Now we have value_counts() for all the variables in acs. So what can we learn from them?

  • hhwt and perwt are always 100, so we can drop them.
  • gq now has just two levels, making it an indicator variable for which definition of household applies. We don’t care, so we’ll drop it too.
  • sex is an indicator variable, but with the levels 1 and 2. We’ll have to look up what they mean.
  • age has 92 unique values and a range that looks like actual years, so we can be confident it’s a continuous variable.
  • You might think hispanic would be an indicator variable, but with 22 unique values it must be a categorical variable.
  • race and marital_status are categorical. Again, we’ll have to look up what the numbers mean.
  • With 17 unique values and examples that are plausible numbers of years in school, edu could be a quantitative variable. We’ll examine this variable more closely.
  • With 2,614 unique values and values that look like plausible incomes we can be confident income is a continuous variable.

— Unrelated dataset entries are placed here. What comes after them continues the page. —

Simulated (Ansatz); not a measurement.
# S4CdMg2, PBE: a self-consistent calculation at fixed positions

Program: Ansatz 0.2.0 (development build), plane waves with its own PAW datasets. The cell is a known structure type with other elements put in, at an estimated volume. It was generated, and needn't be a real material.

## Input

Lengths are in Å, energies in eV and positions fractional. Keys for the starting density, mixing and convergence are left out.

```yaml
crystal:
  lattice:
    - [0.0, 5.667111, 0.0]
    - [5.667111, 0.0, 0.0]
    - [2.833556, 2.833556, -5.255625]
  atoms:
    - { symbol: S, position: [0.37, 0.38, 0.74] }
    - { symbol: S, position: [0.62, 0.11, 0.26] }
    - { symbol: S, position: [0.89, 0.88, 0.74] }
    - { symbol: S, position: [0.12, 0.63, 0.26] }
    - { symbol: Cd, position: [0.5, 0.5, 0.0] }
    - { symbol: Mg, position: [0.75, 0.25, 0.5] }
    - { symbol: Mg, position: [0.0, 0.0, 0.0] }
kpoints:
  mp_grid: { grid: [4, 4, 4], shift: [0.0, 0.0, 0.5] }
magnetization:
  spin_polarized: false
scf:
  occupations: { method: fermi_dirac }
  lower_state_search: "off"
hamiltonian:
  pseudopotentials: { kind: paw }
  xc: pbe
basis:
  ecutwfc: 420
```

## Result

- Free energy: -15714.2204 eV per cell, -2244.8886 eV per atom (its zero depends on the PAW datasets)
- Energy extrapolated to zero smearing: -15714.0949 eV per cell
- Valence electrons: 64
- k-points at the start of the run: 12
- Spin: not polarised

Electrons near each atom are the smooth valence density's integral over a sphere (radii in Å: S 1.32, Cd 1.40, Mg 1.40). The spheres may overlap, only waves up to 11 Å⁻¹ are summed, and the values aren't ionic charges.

Go ahead and drop hhwt, perwt, and gq:

acs = acs.drop(['hhwt', 'perwt', 'gq'], axis=1)

5.10.2 Exercise

Load atus.csv and get value_counts() for all of its variables. Identify the variable types of famincome, hispan, asian.

5.11 Recode Indicator Variables

It is highly convenient to store indicator variables as actual boolean variables containing True or False, with the variable name telling you what it is that is either true or false. Consider the sex variable: right now it contains either 1 or 2, but we can only guess which of those numbers means male and which means female. If we had a variable called female and it contained either True or False, the meaning would be immediately obvious. (Of course this only works in a world where sex is binary. That’s true for the vast majority of data sets right now, but expect data to become more nuanced over time.)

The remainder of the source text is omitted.